Notwithstanding the factual basis for each of plaintiff's six points, it is clear from the record before the court that plaintiff has not discharged its burden. Where, as in the case at bar, the officers to whom the compensation was paid, even though not related, are also in complete control of the corporation's affairs, the situation calls for close scrutiny to determine whether so-called compensation is not in reality a distribution of profits in a manner calculated to avoid payment of income and excess profits taxes. Botany Worsted Mills v. United States, 278 U.S. 282, 49 S.Ct. 129, 73 L.Ed. 379 (1929); Nowland v. Commissioner of Internal Revenue, supra.
An examination of the charts of stock ownership and of the bonus payments reveals that the total bonus payments to Mr. Huff and Miss Smith are exactly equal to the bonus payment to Mr. Northlich during the fiscal years 1956 and 1957, and are approximately equal to the bonus payment to Mr. Northlich during fiscal year 1958. During these years, Mr. Northlich's stockholdings were approximately equal to the combined stockholdings of Mr. Huff and Miss Smith.

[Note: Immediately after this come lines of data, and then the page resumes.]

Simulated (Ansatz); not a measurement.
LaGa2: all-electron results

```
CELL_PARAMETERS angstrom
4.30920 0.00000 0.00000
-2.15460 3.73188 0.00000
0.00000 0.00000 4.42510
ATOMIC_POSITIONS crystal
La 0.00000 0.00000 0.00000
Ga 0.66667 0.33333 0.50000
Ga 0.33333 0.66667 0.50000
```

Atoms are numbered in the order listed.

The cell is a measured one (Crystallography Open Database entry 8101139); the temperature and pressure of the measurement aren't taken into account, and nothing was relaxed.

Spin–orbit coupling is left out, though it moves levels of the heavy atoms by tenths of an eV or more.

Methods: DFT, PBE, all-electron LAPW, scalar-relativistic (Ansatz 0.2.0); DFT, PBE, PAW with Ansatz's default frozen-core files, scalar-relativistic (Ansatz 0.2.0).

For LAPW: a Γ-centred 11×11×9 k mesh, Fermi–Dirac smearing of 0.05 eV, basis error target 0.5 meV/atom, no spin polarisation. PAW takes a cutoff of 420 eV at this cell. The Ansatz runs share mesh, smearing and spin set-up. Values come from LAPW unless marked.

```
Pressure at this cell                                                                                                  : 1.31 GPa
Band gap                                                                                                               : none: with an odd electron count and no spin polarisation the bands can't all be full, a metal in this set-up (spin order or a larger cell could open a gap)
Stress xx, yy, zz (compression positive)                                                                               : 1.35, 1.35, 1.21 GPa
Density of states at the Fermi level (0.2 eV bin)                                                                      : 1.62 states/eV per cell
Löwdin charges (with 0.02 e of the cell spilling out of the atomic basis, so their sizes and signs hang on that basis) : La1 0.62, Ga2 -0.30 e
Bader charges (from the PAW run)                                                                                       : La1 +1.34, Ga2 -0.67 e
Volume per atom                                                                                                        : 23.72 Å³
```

In 1957, when Mr. Stolley acquired 3,000 shares of plaintiff's stock, his bonus, which was $3,000 in 1956, was increased to $5,600 in 1957.
Plaintiff employed approximately 30 people during fiscal years 1956 through 1958. Although about two-thirds of the amount of the total annual salary was paid to non-stockholding employees, the stockholding employees received $26,080 of the $32,025 bonus payments in 1957, and received $14,149 of the $15,849 bonus payments in 1958. The bonus payments to the stockholding employees ranged from a low of 22 percent to a high of 85 percent of their basic salary. However, the bonus payments to the non-stockholding employees averaged only 4 percent of their salary. From the entire record, it appears that the bonus payments to plaintiff's officers were more in the nature of dividends than payments for services rendered, even though plaintiff's officers repeatedly asserted at the trial that stockholding was never used by the Board of Directors as a basis for fixing a bonus.
In Irby Construction Co. v. United States, 290 F.2d 824, 154 Ct.Cl. 342 (1961), this court pointed out that even a payment that is reasonable is not deductible if it was actually a distribution of earnings as contrasted with compensation for services rendered, and that a bonus-type contract which is reasonable with a non-stockholder employee may be unreasonable if made with a large stockholder, since the incentive of the bonus would presumably not be needed to call forth the stockholder's best efforts.
The record is virtually barren, moreover, of evidence of services performed by and salaries paid to other individuals in the same or a comparable business. At the trial, Mr. Northlich testified that, in fixing the compensation of its personnel, plaintiff watched very carefully the compensation paid to all categories of personnel as reflected in published surveys. This testimony of plaintiff's president cannot, standing alone, be deemed sufficient to prove the reasonableness of the total compensation received by the officers of plaintiff, even though defendant offered no witnesses at the trial. See R.J. Reynolds Tobacco Co. v. United States, 149 F.Supp. 889, 138 Ct.Cl. 1, cert. denied, 355 U.S. 893, 78 S.Ct. 266, 2 L.Ed.2d 191 (1957).
It follows then that plaintiff is not entitled to recover and its petition must be dismissed.
The opinion, findings of fact and recommended conclusion of law are submitted under the order of reference and Rule 57(a)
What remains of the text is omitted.